Fenenbock's Announcement & Cultural Exploitation

I've always hated when people who are not Latino feel like they need to speak to us in Spanish. I've been writing about it since Shapleigh used to do it regularly.

Thats just flat-out old school pandering.

But Dori Fenenbock took things an embarrassing step further during her announcement for the congressional seat currently occupied by Congressman Beto O'Rourke.

She crossed the line from pandering into cultural exploitation. She used something from Chicano cultura for her own personal political gain and its shameful.

Also, its good she was wearing boots because she must've known the amount of bullshit that was about to come out of her speech.

The use of the chant of ¡Si Se Puede! was beyond pandering, it was cultural exploitation.

Now before David K, a rich white guy from privilege writes a blog post to defend a rich white lady from privilege about the use of a Spanish term he doesn't even understand the cultural implications of, let me explain why it bothered me so much that Fenenbock had the audacity to use it.

¡Si se puede! was the rallying cry used in the fields to organize workers that were treated like 20th century slaves. It was the rallying cry of the poor, disenfranchised, and exploited workers who were taken advantage of because of the color of their skin and for profit.

People like my mother. My mother was a farmworker. As were my grandparents and my uncles and aunts. They toiled in the hot Arizona sun going from farm to farm to work the fields. It was long hours of back-breaking work. If you have never done it, you can't fully appreciate how terrible "la pisca" really is. Long hours of work before and after school, just to contribute a small amount to the household income - and later in life, your body pays the price.

¡Si se puede! was what they chanted on the picket lines in the fields when organizers for the United Farmworkers Union, like my father, conducted strikes and boycotts to call attention to the plight of the most humble of people who couldn't afford lawyers and fancy PR firms to tell their story.

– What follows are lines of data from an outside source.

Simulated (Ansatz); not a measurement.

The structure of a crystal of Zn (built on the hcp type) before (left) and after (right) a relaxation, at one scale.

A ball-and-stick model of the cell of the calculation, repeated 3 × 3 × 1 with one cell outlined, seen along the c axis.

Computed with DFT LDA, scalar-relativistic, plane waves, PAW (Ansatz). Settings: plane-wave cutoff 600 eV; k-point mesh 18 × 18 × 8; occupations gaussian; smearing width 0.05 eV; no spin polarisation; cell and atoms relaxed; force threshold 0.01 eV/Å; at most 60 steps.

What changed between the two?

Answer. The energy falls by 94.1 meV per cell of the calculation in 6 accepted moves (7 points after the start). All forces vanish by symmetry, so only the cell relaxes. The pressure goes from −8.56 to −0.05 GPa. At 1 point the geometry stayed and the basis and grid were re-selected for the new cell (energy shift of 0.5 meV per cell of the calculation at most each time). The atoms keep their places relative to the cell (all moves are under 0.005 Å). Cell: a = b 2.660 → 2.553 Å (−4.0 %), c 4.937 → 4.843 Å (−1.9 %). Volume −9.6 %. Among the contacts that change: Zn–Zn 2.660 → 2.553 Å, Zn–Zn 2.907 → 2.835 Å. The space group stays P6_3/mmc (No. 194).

And right now, I can't honestly tell you who I'm more pissed at - the rich white lady who said her biggest struggle was being a bailiff while in law school and used the term because she was standing in front of a bunch of brown people, or the brown people that clapped and chanted along.

Speaking of her "struggle" - she should stop talking about how working as a bailiff while she was in law school was her big struggle in life.

Give me a break.

That kind of income is a career goal for most El Pasoans, but to her it was roughing it. A bailiff earns significantly more than what the average El Paso family makes in a year. Struggle is having to push a car because its a clunker and all you can afford. Its going to collect commodities from a food pantry to make a meal for your kids. Struggle is having to work a couple of jobs to make ends meet, or sell plasma to pay a bill. Struggle is having to take your kids on the city bus to drop them off at day care before you ride the bus to work because that clunker finally gave out on you.

Struggle is having to work a couple of jobs to make what a bailiff makes.

There is a lot more I want to say about her announcement, particularly a round-up of all the hypocrisy that her speech contained, but I'll post that later today. For now, I want to stick with the fact that she used a rallying cry for the disenfranchised who struggled for the most basic improvements in working conditions as a punchline in her speech.

Here's a picture of my mom, the farmworker who now lives in here in El Paso, standing in the hot Arizona sun fighting for better pay and working conditions for the exploited, with her two oldest boys and pregnant with her first daughter.

I'm the handsome one on the left.


That lady right there, she can use the term ¡Si se puede! whenever she damn well pleases. She's earned it, along with countless other workers and supporters of El Movimiento over the years who's names are lost to history.

Because it belongs to us.

Its ours.

And its not for sale,  and its NOT to be stolen.